Publish/Subscribe Architecture for P2P Networks
Search applications can be categorized into two models:
request/response and publish/subscribe. The former is the traditional,
where a query is submitted on demand expecting immediate
results; if none exists, a response indicating so is returned.
Contrarily, a query in the publish/subscribe model is submitted and
stored in advance, for which the results may not yet exist but the
query subscriber expects to be notified when they later become
available. This model is thus suitable for search applications where
queries await future information, as opposed to the traditional
applications where the information to be searched must pre-exist. This
project is focused on the publish/subscribe model and our goal is
to devise a mechanism that can be integrated into a given P2P network
to enable applications of this model. With this mechanism, a human
monitor in a P2P-based geographical observation network will be able to
subscribe a query to receive alerts of fire occurrences so that
necessary rescue efforts can be dispatched quickly; or in a P2P-based
scientific information sharing network, a subscriber will be notified
when new scientific information is published.

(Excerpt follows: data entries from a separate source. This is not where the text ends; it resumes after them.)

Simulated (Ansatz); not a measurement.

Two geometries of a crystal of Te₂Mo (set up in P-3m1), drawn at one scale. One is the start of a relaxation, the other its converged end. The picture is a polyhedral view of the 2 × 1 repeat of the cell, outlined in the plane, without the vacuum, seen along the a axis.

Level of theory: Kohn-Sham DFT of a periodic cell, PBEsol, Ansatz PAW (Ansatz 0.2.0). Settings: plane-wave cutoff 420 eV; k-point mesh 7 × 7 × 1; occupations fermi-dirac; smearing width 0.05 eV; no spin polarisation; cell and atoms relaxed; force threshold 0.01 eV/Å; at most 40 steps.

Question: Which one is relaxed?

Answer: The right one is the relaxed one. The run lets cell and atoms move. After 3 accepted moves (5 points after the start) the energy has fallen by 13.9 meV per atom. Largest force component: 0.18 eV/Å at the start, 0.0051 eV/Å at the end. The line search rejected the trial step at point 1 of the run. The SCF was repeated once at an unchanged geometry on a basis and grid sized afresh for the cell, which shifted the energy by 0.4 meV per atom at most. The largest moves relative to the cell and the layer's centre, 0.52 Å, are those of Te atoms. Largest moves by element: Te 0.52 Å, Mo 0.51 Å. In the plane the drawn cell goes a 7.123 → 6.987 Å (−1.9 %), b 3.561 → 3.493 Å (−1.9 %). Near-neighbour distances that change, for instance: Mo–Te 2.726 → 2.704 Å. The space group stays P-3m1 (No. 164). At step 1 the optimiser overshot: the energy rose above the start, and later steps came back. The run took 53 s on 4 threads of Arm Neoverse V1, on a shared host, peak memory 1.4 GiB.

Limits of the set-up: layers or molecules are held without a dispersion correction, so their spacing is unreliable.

For DHT structured P2P networks, we have developed a random projection based method [ICCCN 08] that can deploy any publish/subscribe service on top of a CAN-based network. Most recently, we have developed PUB-2-SUB [IFIP Networking 09] which can be integrated into any unstructured network to allow any number of content-based publish/subscribe applications to be deployed simultaneously. Unlike the gossip-based approach previously recommended for unstructured networks, the proposed technique is based on directed routing and incurs less storage and communication costs. This is evident in an evaluation study in which PUB-2-SUB is compared to a representative technique of the other approach. It is also found that our technique results in low computation cost and low notification delay and remains highly effective in cases when many nodes in the network stop to function. PUB-2-SUB works best for P2P-based cooperative networks in which the nodes are supposed to be functional most of the time and failures should not happen too often. Thus, data grid networks and institutional collaborative networks can take full advantage of the proposed technique.
Storage and Search in P2P/Overlay Networks
Many good data indexing and search techniques were already
proposed for
centralized systems (e.g., database management systems, web search
engines). Yet, it remains a challenge how to achieve the same success
for systems whose data and computing nodes are decentralized and
frequently changing. The reason is that while existing
solutions focus mainly on data complexity, for decentralized data
networks we should consider both data complexity and network complexity
and their effect on each other. In other words, in addition to the
curse of dimensionality and insert/delete operations of the data, we
should also address the dimensionality (network size, connectivity) and
churn effect (insert/delete operations) of the nodes. I have proposed
EZSearch [USENIX 2005, COMCOM 2008] – a self-organizing and decentralized
infrastructure
that decouples the data component and network component for efficient
management and provides an indexing map between these two components
for effective data retrieval. EZSearch is highly scalable with the
growth of both the data and network. I have been awarded a
$225K NSF grant to explore other potentials of EZSearch and implement a
real system with additional functionalities such as security and
economics. The period of this grant is 9/2006 – 9/2009. Go
to the website of this project.
Multimedia Dissemination in P2P/Overlay Networks
The
traditional method for multimedia dissemination is client/server based,
where the content is always provided directly from the source or its
mirror sites. This method is not scalable due to the limit of server
bandwidth. The P2P method, on the other hand, allows clients to forward
content previously obtained to other clients and, therefore,
potentially has an excellent scalability. The quality of service
(delay, loss, smoothness) in this network, however, is difficult to
maintain due to the high frequency of node membership changes. I
proposed a novel solution called Zigzag [INFOCOM 2003, JSAC 2004] that builds a
highly robust and efficient P2P framework for effective multimedia
dissemination. This idea, since its publication, has received more than
500 citations (source: Google Scholar). Its original INFOCOM
paper
[INFOCOM 2003] was
one of the most-cited documents published in 2003 (source:
http://citeseer.ist.psu.edu/articles2003.html).
I was also the chief architect of a series of highly scalable overlay techniques for large-scale multimedia multicast [18, 16, 17, 14, 13, 8]. Among these techniques is Range Multicast [18, 16, 8], an innovative overlay multicast protocol for video on demand. This work, implemented in both Windows and Linux OS’s, led to a $300K NSF grant (2001-2004) awarded to my advisor, which funded my doctoral study.
Multimedia Broadcast in Mobile Ad hoc Networks
In this project, I focused on enabling
multimedia services in
infrastructure-less networks. Specifically, I proposed MobiVoD [MDM 2004] -
the first system design for video-on-demand applications in ad hoc
networks. I also proposed a congestion-adaptive ad hoc routing protocol
(CRP) [WCNC 2005, TPDS 2006], which is suitable for multimedia communications.